Document Type

Article

Publication Date

2-11-2015

Abstract

Section 702 of the Foreign Intelligence Surveillance Act (FISA) authorizes the NSA to collect the electronic communications of non-U.S. targets located overseas. Recent media reports and declassified documents reveal a more extensive program than publicly understood. The article begins by considering the origins of the current programs and the relevant authorities, particularly the transfer of part of the post-9/11 President’s Surveillance Program to FISA. It outlines the contours of the 2007 Protect America Act, before its replacement in 2008 by the FISA Amendments Act (FAA). The section ends with a brief discussion of the current state of foreign intelligence collection under Executive Order 12333.

The article next turns to statutory issues related to targeting, post-targeting analysis, and the retention and dissemination of information. It argues that the NSA has sidestepped FAA restrictions by adopting procedures that allow analysts to acquire information to, from and about targets. In its foreignness determination the agency assumes, absent clear evidence to the contrary, that the target is a non-U.S. person located outside domestic bounds. And weak standards mark the foreign intelligence purpose determination. Together, these elements allow for the collection of U.S. persons’ international communications, even as they open the door to intercepting domestic communications. In regard to post-targeting analysis, the article draws attention to the intelligence community’s use of U.S. person information to query data obtained under §702, effectively bypassing protections Congress introduced to prevent reverse targeting. The article further notes in relation to retention and dissemination, that increasing consumer and industrial reliance on cryptography means that the NSA’s retention of encrypted data may soon become the exception that swallows the rule.

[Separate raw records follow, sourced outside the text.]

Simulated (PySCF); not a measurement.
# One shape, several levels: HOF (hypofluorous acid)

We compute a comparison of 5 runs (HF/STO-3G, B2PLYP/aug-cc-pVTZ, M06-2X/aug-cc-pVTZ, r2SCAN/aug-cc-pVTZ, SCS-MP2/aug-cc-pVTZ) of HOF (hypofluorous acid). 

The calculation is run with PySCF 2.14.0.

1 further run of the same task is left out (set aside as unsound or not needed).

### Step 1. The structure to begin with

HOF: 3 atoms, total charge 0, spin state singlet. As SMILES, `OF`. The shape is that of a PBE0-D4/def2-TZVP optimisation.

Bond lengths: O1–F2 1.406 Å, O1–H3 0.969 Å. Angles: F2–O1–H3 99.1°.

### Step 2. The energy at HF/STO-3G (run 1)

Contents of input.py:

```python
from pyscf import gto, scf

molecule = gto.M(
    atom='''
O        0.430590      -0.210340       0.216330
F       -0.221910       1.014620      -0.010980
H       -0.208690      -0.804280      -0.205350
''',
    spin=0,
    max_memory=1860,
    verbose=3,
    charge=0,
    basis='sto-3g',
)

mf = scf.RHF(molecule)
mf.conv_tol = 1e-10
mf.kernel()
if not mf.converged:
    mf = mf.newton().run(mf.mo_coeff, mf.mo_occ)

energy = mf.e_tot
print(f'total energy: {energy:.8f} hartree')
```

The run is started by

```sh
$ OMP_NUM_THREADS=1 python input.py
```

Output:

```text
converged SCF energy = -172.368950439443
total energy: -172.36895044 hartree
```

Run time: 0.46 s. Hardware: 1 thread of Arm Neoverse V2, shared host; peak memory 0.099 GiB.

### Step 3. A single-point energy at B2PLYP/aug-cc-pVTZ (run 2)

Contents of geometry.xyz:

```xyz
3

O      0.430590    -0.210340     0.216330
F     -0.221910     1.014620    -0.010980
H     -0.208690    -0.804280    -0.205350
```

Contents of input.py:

In its constitutional analysis, the article finds certain practices instituted under §702 to violate the Fourth Amendment. The NSA’s actions, for purposes of the warrant clause, are constitutionally sufficient insofar as foreign intelligence gathering to or from non-U.S. persons is concerned. The tipping point comes in regard to criminal prosecution. Absent a foreign intelligence purpose, there is no exception to the warrant requirement for the query of U.S. persons’ international or domestic communications. The interception of U.S. persons’ communications under §702 must comport with the reasonableness requirements of the Fourth Amendment. A totality of the circumstances test, in which the significant governmental interest in national security is weighed against the potential intrusion into U.S. persons’ privacy, applies. The incidental collection of large quantities of U.S. persons’ international communications, the scanning of content for information about non-U.S. person selectors/targets, and the interception of domestic communications in MCTs, as well as the query of data using U.S. person identifiers, fall outside the reasonableness component of the Fourth Amendment.

The article concludes by calling for renewed efforts to draw a line between foreign intelligence gathering and criminal law and to create higher protections for U.S. persons, to ensure that the United States can continue to collect critical information, while remaining consistent with regard to the right to privacy embedded in the Fourth Amendment.